Google’s AI can predict floods with 75% precision

Floods are among the most common — and deadly — natural disasters in the world. Every year, they’re responsible for tens of thousands of fatalities and hundreds of millions of displaced homeowners. And they’re extraordinarily costly — in the U.S. alone from 2005 to 2014, the average flood claim was $42,000, and total flood insurance claims averaged more than $3.5 billion per year.

Accurate flood forecasting is a desirable goal, needless to say; according to some studies, early warning systems can reduce deaths and economic damages by over a third. Fortunately, it’s one scientists continue to inch toward with the help of artificial intelligence (AI). In a new paper (“ML for Flood Forecasting at Scale“) published on the preprint server Arxiv.org, researchers from Google, the Israel Institute of Technology, and Bar-Ilan University describe a machine learning system that accurately predicts riverine floods — that is, floods from overrun riverbanks.

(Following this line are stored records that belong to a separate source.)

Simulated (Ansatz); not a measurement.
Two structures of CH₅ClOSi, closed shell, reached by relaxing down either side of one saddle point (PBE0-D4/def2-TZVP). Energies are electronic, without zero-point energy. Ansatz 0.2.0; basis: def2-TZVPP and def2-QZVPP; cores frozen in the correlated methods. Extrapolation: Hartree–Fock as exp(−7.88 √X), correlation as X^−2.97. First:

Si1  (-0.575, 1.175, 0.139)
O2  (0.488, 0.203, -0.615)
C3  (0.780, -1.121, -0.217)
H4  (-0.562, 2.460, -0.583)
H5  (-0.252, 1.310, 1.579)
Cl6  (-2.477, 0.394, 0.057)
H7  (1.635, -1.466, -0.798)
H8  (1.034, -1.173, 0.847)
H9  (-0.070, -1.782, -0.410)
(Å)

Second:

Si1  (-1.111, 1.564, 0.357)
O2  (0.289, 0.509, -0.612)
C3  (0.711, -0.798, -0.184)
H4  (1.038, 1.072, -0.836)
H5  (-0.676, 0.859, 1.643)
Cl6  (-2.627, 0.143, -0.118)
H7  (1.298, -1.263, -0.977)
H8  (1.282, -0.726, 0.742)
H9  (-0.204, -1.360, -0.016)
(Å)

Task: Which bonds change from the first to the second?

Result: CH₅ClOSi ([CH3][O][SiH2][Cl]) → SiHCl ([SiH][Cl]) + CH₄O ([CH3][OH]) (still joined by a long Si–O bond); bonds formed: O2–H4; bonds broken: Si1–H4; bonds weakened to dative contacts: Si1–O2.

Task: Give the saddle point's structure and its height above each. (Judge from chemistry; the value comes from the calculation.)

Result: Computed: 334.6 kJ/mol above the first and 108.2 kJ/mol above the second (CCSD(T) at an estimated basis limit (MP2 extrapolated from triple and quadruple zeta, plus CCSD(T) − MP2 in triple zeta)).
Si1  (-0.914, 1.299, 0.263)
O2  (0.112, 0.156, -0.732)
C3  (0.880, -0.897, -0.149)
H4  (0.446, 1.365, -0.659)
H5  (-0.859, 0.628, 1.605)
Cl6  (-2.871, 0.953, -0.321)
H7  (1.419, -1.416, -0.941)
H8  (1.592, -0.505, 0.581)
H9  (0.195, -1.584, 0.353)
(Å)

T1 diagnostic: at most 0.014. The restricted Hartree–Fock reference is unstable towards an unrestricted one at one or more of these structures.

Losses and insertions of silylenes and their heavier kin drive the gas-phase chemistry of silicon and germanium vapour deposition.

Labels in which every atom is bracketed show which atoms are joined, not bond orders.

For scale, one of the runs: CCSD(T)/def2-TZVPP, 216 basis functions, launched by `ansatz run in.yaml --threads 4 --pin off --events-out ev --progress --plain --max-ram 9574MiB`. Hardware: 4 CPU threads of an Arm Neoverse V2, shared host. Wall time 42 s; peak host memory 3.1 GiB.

The study is a retrospective on Google’s work in Patna, India late last year, where the Mountain View company piloted a flood-predicting model in partnership with the Central Water Commission of India. And it builds on research published by Harvard and Google in August 2018, which described an AI model capable of predicting the location of aftershocks up to one year after a major earthquake, and by Facebook AI researchers in December, who developed a method to analyze satellite imagery and quantify damage from fires and other disasters.

“Effective riverine flood forecasting at scale is hindered by a multitude of factors, most notably the need to rely on human calibration in current methodology, the limited amount of data for a specific location, and the computational difficulty of building … models that are sufficiently accurate,” the team wrote. “Machine learning is primed to be useful in this scenario: learned models [frequently] surpass human experts in complex high-dimensional scenarios.”

As the paper notes, one of the biggest challenges in building a flood prediction model is parameter calibration, an optimization process aimed at matching the algorithm’s predictions to certain baseline measurements. The standard approach involves significant manual work, and often results in models that aren’t generalizable.

The researchers overcame a few of those barriers by drawing on real-time measurements and short-term forecasts of river water levels, from which their model generates an inundation map — a map that shows where flooding may occur over a range of water levels — estimating the extent of the predicted flood. They claim that, based on alerts produced for the 2018 monsoon season, the forecasts are accurate down to a resolution of 300 meters, with over 90 percent and 75 percent recall and , respectively.

“[Th]e physical processes [of floods] are relatively well understood for several decades now, and relatively little calibration [was] required,” the study’s authors wrote.

That said, it’s not a perfect model, owing to high computational costs from the physics-based simulations and inaccuracies due to erroneous inputs. But the team believes that machine learning techniques hold the key to improving predictions in future work, and that those techniques might one day be used to forecast events not simulated by physics-based models, such as snowmelt and river discharge.

One imagines that the fruits of those labors will eventually make their way into Google’s Google Public Alert program, which informs users of apps like Google Search, Maps, and Google News of ongoing or impending natural disasters such as hurricanes, volcanic eruptions, tsunamis, and earthquakes. Government agencies in the U.S., Australia, Canada, Colombia, Japan, Taiwan, Indonesia, Mexico, the Philippines, India, New Zealand, and Brazil currently participate.

“We believe ML can improve the quality of multiple components,” they said. “Toward making this possible, we are collecting, organizing and combining open data sets from different sources to make this problem more accessible for the ML community.”